Considered one of literature's great love stories, Dumas' Camille has been retold numerous times on stage and screen, perhaps most family in George Cukor's 1937 film starring Greta Garbo. Dumas (fils) - the illegitimate son of the French author of the same name who wrote The Three Musketeers and The Count of Monte Cristo - wrote the novel The Lady of the Camellias in 1848 and four years later himself wrote the play Camille which inspired Verdi's opera La Traviata in 1853. Bartlett's new adaptation goes back to the original novel to reveal a portrait of a woman who can afford anything - except to fall in love.
Set against a backdrop of the glittering salons and boudoirs of 19th-century Paris, the story traces the last six months in the life of Marguerite Gautier (Camille), the best-dressed, most expensive and successful prostitute in town. When handsome young client Armand Duval first catches sight of her across a crowded theatre, he's plunged into an erotic obsession, which Marguerite reciprocates in a scandalously passionate affair. But the strength of their feeling tears both their lives apart.
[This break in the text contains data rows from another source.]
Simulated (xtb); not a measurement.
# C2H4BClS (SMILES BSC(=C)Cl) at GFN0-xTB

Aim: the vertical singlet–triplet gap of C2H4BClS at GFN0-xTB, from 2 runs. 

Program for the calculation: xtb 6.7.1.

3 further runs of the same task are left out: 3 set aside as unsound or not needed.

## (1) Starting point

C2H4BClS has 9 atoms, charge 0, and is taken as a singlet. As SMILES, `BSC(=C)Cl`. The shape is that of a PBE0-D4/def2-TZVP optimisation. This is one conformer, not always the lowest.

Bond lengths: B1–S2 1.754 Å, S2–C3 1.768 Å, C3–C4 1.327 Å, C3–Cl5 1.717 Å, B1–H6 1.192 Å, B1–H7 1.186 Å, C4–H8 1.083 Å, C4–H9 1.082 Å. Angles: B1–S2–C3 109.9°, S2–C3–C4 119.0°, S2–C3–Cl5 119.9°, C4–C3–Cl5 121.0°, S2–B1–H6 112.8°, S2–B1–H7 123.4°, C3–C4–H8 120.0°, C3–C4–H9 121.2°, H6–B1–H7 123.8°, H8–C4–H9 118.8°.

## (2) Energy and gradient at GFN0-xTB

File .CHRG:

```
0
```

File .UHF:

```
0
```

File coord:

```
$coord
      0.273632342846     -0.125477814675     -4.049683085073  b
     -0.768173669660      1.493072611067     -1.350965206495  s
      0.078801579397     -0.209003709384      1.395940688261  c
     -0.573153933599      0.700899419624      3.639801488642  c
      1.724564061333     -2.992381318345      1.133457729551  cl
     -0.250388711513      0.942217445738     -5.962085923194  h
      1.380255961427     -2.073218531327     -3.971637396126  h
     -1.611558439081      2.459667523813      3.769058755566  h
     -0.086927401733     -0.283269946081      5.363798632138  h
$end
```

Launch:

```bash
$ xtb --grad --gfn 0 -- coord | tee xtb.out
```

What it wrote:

Nardini, who makes a rare stage appearance to star as Marguerite Gautier, is best known for her role as Anna in the cult BBC TV series This Life. Her other screen credits include Rough Treatment, Undercover Heart, Big Women, Reckless, Flying Blind and Tube Tales. On stage, she has previously worked with McVicar on the 1994 production of Liz Lochead's Mary Queen of Scots Got Her Head Chopped Off at the Royal Lyceum in Edinburgh.
McVicar has since built his international renown for controversial productions at major opera houses around the world, most recently, Rigoletto at ROH Covent Garden, Carmen at Glyndebourne and Tosca for English National Opera at the Coliseum. Camille is designed by Nicky Gillibrand with lighting by Paule Constable.
Following London, Camille will visit Theatre Royal Bath (15 - 19 April), Theatre Royal Newcastle (22 - 26 April), Theatre Royal Glasgow (29 April - 3 May), Malvern Theatres (6 - 10 May), Blackpool Grand Theatre (13 - 17 May) and Oxford Playhouse (20 - 24 May).